Finally, I'd like to add a few thoughts about the A/B/X testing method. Not knowing what I was hearing made for a very intense listening session. During the A/B part, obviously we knew there were two different cables being heard, and we simply described the differences, if any, between the two. That part was fairly easy. The test changed when we heard the third X part. We did not know if you switched cables again or not. Now we were being asked to remember the sound of the previous two cables while listening to unfamiliar music and identify if the third cable was the same as the first or the second. I found this test to be fundamentally different from the first test. We were not listening for differences, but instead testing our recall ability. I thought I correctly identified it, but was clearly wrong. That knowledge of failing the test then influenced my listening for the rest of the evening and contributed to an overall very confusing listening session. I don't know much about blind testing. The fact that I failed it and that you are clearly certain which cable you prefer means either that this kind of testing is somehow flawed, that I am not a good testing subject and poor listener, or that bias may enter into your decision, or something else entirely. I don't really know.
Peter,
you a "poor listener"? it is obvious to me that you are an excellent listener. You always make astute observations, which also have helped me many times to improve my system.

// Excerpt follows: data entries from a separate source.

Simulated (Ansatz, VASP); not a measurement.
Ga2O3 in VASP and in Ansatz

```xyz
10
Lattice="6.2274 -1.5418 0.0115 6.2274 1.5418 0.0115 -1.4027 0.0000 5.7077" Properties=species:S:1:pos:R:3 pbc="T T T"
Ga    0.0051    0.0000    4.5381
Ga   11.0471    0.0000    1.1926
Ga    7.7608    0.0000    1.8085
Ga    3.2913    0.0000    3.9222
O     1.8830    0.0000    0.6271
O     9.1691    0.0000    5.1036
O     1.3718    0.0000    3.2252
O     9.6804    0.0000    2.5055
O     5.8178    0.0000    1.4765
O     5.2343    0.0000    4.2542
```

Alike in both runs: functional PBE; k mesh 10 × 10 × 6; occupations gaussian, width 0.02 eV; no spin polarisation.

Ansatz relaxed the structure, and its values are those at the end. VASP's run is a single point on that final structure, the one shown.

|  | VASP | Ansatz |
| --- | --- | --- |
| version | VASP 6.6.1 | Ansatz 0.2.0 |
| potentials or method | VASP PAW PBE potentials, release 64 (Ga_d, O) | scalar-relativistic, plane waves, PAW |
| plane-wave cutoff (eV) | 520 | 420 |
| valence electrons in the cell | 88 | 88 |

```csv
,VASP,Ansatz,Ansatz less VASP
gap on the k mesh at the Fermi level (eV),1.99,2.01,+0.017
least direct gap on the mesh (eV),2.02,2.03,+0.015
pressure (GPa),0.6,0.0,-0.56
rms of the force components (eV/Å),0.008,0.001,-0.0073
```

The problem seems to lie more in blind tests. ABX proponents view humans as scientific objects, as lab rats, as it were. We aren't. As has been observed by others, these tests induce psychological stress, as well as expectations, which can be detrimental to our cognitive abilities.
Also sighted tests can be problematic, even when you are certain that there is little bias against an expected improvement. I once did a test of a well regarded power cable on my CD transport, and was perfectly willing to spend the extra grand for it. I did rigorous testing, one parameter at a time (e.g., tone, detail, dynamics, rhythm & timing etc.), and a number of times I thought there was a difference. Only, switching back there just wasn't. Due to all these false positive flags It took me a long time to decide there indeed was no difference. It was exhausting. Towards the end, when I had already concluded that if there was any difference it was not significant enough to buy the cable, and I was just simply curious to hear any difference at all, the false positives still kept creeping up here and there.
The best thing, as several here at WBF have suggested, may be to take your time with one component in a stress-free manner, get to live with it for a while, and then switch back to assess if there was any meaningful difference to you.